Columbus Crew SC duo share powerful memories, emotions of refugee experiences as crisis rumbles on

OBETZ, Ohio – With immigration and refugees from Syria very present in the national zeitgeist, Columbus Crew SC fans don’t have to look far to see the results of immigration in their own team.

Star striker Kei Kamara left war-torn Sierra Leone at 16 and came to America through the US Refugee Admissions Program.

He remembered the day in 2000 as “the happiest day of our lives.”

“It wasn’t just me, it was hundreds of people on that flight,” he said. “And every single one of us were just so happy to get out of a war-torn country and know that we’re going somewhere where things were going to be stable, and we were going to be able to live a better life.

“Everybody goes in and if you get approved, you come out with a little bag. You get approved and coming out, you just start dancing. Everybody just knows, ‘Yes, I qualified,’ while everyone else is outside is just so nervous and waiting to see if you qualified.”

He remembers everyone was like a family on their ride to America.

“We all knew we all had that chance, finally, to leave,” he said.

Kamara would become a US citizen, but continued to represent Sierra Leone on the national team through this season.

Crew SC winger Justin Meram was born in Michigan, but both of his parents were immigrants from Iraq, the national team he represents.

He said the current state of the world has loved ones concerned for his safety on trips with Iraq, but he isn’t worrying.
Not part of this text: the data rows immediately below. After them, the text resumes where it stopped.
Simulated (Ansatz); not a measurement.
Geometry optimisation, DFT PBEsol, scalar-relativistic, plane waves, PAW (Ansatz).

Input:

“My parents, friends, family are always worrying for my safety,” he said. “I tell them all the time, ‘I don’t think you’re safe anywhere at this moment.’ You start wondering, ‘Can I do this or that because of safety?’ and you’re not living. You have to obviously not put yourself in certain positions, but you have to go on with your daily lives.”

And though he’s the son of two immigrants, Meram understands the difference in opinion many have over the issue of refugees.

“It’s a tough situation going on in this world right now where everywhere you look – your hometown, in the state next to you, in the country next to you – something is going on,” he said. “It’s disappointing, [the idea of] holding back the refugees. But at the same time, when you look at what’s going on in the world, there are problems and there are a lot of people dying. That affects everyone as well, and I don’t think there’s a right or wrong answer.”

But for Kamara, the idea of an American dream that he’s lived could ring true for many others who are trying to come to the States.

“For me, the US is a land of opportunities,” he said. “They say that, but it’s not just written, it’s really true. To lend a hand to people that are suffering and struggling, it’s the best thing you can ever do.”